EICMA is the world’s biggest showcase of new motorcycles. Now in its 76th year, more than 1000 exhibitors from 156 countries have revealed new motorcycles from every market sector.

MV Agusta Brutale 1000 Serie Oro

It’s not every day MV Agusta introduces a completely new bike, so the advent of the new Brutale 1000 Serie Oro is worth trumpeting – and all the more so because it storms in as the world’s most powerful nakedbike. Its 153kW at 13,450rpm or 156kW with the race exhaust fitted beats all but a couple of Superbikes and comes from an almost entirely new 998cc inline four. It’s Euro4-legal and will eventually power a new MV Superbike, too, but for now the limited-edition (300 will be made) Brutale Serie Oro is its only home.

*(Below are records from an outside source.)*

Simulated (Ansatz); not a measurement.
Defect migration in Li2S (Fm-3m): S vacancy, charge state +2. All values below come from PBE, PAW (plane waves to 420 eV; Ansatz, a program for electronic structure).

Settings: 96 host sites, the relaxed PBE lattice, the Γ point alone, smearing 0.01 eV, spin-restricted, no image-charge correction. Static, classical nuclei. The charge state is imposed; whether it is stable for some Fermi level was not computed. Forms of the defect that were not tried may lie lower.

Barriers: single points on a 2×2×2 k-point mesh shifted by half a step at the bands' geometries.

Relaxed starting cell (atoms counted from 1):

The chassis is a new iteration of MV’s usual trellis-and-cast-alloy concoction, adorned with Brembo and Öhlins kit and, of course, a single-sided swingarm. Wings, definitely the hot trend of 2019, are added to the sides of the newly-designed carbon bodywork, while carbon BST wheels keep the weight down to just 186kg (dry). There’s all the latest electronics, with Bosch 9.1 cornering ABS, traction control and every other imaginable bell and whistle.

Ducati Diavel 1260

With the launch of the 1262cc XDiavel a year ago, it’s now the Diavel muscle-cruiser’s turn  to adopt the same more powerful and variable-valve-timed V-twin. It also takes on the XDiavel’s chassis, but its rear-set footpegs and a sportier riding position means it is more naked muscle bike than custom cruiser. There’s an S version with Öhlins suspension, but both models get cornering traction and ABS, Brembo calipers along with a host of electronic goodies like wheelie control and cruise control. The S also gets a quickshifter, multimedia control and launch control.

Husqvarna Svartpilen 701

A concept always guaranteed for production, the Svartpilen 701 is a neo-retro flat-tracker that draws heavily on the KTM parts bin, with the frame and engine from the 690 Duke, WP suspension and some surprisingly high-end electronics for a single-cylinder machine.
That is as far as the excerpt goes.